The military regime in Burma is intent on wiping out Christianity in the country, according to claims in a secret document believed to have been leaked from a government ministry. Entitled "Programme to destroy the Christian religion in Burma", the incendiary memo contains point by point instructions on how to drive Christians out of the state.

The text, which opens with the line "There shall be no home where the Christian religion is practised", calls for anyone caught evangelising to be imprisoned. It advises: "The Christian religion is very gentle – identify and utilise its weakness."

Its discovery follows widespread reports of religious persecution, with churches burnt to the ground, Christians forced to convert to the state religion, Buddhism, and their children barred from school.

Human rights groups claim that the treatment meted out to Christians, who make up six per cent of the population, is part of a wider campaign by the regime, also targeted at ethnic minority tribes, to create a uniform society in which the race and language is Burmese and the only accepted religion is Buddhism.

In the past year, an estimated 27,000 members of the predominantly Christian Karen tribe were driven from their homes in eastern Burma.

In Koh Kyi village, in Arakan State, a monk backed by the military burnt down the local church. In another state, 300 monks were allegedly sent by the regime to forcibly convert the populace, all of whom belonged to the Chin ethnic group, which is mostly Christian.

The document, shown to The Sunday Telegraph by human rights groups, may have been produced by a state-sponsored Buddhist group, but with the tacit approval of the military junta. The regime has denied authorship of the document – which also calls for teenagers to be prevented from wearing Western clothes – but has made no public attempt to refute or repudiate its contents.
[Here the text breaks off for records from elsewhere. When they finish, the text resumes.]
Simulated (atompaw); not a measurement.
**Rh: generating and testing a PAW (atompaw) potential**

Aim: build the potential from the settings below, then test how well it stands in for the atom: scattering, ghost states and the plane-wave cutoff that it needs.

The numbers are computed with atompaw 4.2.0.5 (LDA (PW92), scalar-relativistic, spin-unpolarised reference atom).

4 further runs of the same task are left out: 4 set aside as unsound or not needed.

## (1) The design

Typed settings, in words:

The dictatorship has long been accused of large-scale human rights abuses. In power since 1988, the generals annulled the National League for Democracy's sweeping 1990 election victory and jailed its leader, the Nobel peace prize-winner Aung San Suu Kyi. She remains under house arrest. Last week she was accused of tax evasion for failing to hand over any of her Nobel prize winnings to the authorities.

Eha Hsar Paw, a Karen Christian, who fled her village while heavily pregnant to a refugee camp near the border with Thailand, said: "The journey here was very difficult. It was hard to leave our village, but if we had stayed there we would all be dead."